Nanoscale currents improve understanding of quantum phenomena

4 mei 2022

Intrinsic currents associated with quantum states can play an important role in designing new quantum technologies.

Source: Shutterstock.

Besides charge, subatomic particles like electrons also carry a property called spin, which is responsible for magnetism. Novel proposals to use spin to store information have emerged in recent years with the promise to be more energy efficient and to bring new functionalities to devices of communication and sensing. For his PhD research, Adonai Rodrigues Da Cruz studied the spin dynamics in more detail using theory and numerical simulations. He defended his thesis at the department of Applied Physics on May 3rd.  

Spin defects

The ability to control single quantum states is crucial for the development of new quantum technologies for future communication, sensing, and information processing devices. In recent years, a number of novel ways of using electron spin to store digital information in such quantum technologies have been proposed.

The use of defects in semiconductor materials carrying spin (so called spin defects) have been promoted as materials to create quantum bits – the key component of any quantum technology.

Sensors based on spin defects, such as the nitrogen-vacancy (NV) center in diamond, are already commercially available and have emerged as the most exciting new technology for nanoscale magnetic measurements. By controlling and interrogating the spin state of this crystal defect, researchers have been able to measure extremely small magnetic fields, and thus study the properties of new materials in more detail.

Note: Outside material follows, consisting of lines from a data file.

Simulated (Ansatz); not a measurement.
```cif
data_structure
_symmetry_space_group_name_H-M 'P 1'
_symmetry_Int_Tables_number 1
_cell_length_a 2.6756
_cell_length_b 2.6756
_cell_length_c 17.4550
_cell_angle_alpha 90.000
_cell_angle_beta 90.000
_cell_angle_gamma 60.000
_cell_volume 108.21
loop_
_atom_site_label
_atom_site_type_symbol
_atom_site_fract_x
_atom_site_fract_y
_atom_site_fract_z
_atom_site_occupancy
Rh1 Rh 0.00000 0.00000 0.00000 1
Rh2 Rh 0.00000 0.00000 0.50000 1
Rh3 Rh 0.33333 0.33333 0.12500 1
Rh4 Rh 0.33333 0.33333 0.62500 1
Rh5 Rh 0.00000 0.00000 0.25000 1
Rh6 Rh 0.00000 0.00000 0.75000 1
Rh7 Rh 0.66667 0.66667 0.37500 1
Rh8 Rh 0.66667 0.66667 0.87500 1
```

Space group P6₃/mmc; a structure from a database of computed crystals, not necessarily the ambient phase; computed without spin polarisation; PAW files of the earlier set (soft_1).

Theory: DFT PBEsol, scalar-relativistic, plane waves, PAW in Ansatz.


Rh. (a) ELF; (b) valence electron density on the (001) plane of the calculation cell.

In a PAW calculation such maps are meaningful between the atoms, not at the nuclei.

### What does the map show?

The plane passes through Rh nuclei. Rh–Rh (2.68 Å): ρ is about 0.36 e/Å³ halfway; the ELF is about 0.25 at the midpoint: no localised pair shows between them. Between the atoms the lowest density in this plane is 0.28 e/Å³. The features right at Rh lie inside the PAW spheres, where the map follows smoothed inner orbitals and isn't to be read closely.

Understanding orbital effects

Up to now, both experimental and theoretical studies on single defects in semiconductors have focused more on the spin part and largely neglected the orbital contribution to the local properties around the defects.

For his PhD research, Adonai Rodrigues Da Cruz sought a better understand of the orbital effects. This insight was provided through the development of theoretical formalisms to describe circulating currents in different materials. Using numerical simulations and analytic expressions for the propagation of electrons in two-dimensional semiconductors, he accurately predicted how nano-currents distribute according to the surrounding environment.

Fringe magnetic fields can be generated by the circulating currents around single spin defects located inside the semiconductors.  One of the main findings of Da Cruz’s research is that both the magnitude and spatial dimensions of the fringe magnetic field are within the desired range of sensitivity of current NV-based probes. Therefore, a scanning NV sensor could be used as a direct probe of the internal orbital magnetism associated with single defects.

Da Cruz’s work also suggests that the spatial features of the currents can be strongly tuned by external gating, opening up the possibility of electrically control short-distance spin couplings, which is essential for quantum entangling gate, an important operation in quantum computing.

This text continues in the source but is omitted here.